In 2018, the state of Florida restored the right of convicted felons to vote, with a few exceptions. Unfortunately, the state apparently put no safeguards in place to determine eligibility at the time of registration. This led to ineligible felons registering to vote, receiving a ballot, and voting.
Here’s one case:
In the case of Wood and at least 18 other people DeSantis has accused of voting illegally in 2020, the statewide prosecutor said they committed crimes in multiple jurisdictions when they first registered to vote and then cast a ballot, each third-degree felonies carrying up to five years in prison.
When Wood signed up to vote, his registration form went to the Miami-Dade County Supervisor of Elections, who then forwarded that form to the Secretary of State’s office in Leon County to verify his eligibility — making it two jurisdictions, according to the statewide prosecutor.
The Secretary of State’s office, which reports to DeSantis, verified Wood’s eligibility through a quick search, and he was sent a voter ID card.
When Wood voted on Nov. 3, 2020, he did so in Miami-Dade, but his vote was certified in Leon County.

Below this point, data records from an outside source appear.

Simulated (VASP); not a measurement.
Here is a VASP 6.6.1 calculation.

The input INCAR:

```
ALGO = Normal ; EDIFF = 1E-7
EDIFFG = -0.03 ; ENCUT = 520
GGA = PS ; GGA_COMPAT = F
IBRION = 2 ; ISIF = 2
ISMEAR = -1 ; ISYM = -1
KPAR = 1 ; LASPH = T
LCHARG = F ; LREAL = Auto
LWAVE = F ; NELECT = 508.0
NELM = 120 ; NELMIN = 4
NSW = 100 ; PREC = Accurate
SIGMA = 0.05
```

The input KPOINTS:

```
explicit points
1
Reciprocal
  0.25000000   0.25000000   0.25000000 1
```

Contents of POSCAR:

Governor Ron DeSantis says, “They’re going to pay the price,” but in the end, when this is sorted out, it will be DeSantis and the state of Florida that “pay the price” if there is any justice left in this nation. The burden needs to be on the state to determine eligibility at the time of registration in special cases like these. If the state, under its own laws, registered the person to vote, it’s on the state, not the person registering and voting, unless the state can prove the person intentionally and knowingly committed voter fraud.
At the very least, this was a poorly-executed law. The state had tens of thousands of previously-barred voters entering the voter rolls. A smart implementation would have asked the right series of questions so the applicant and registration officials could quickly determine eligibility.
At the worst, this looks like the old Jim Crow voter intimidation perpetrated by party officials against people who “vote the wrong way.”
Someone, anyone, please, tell me I’m wrong.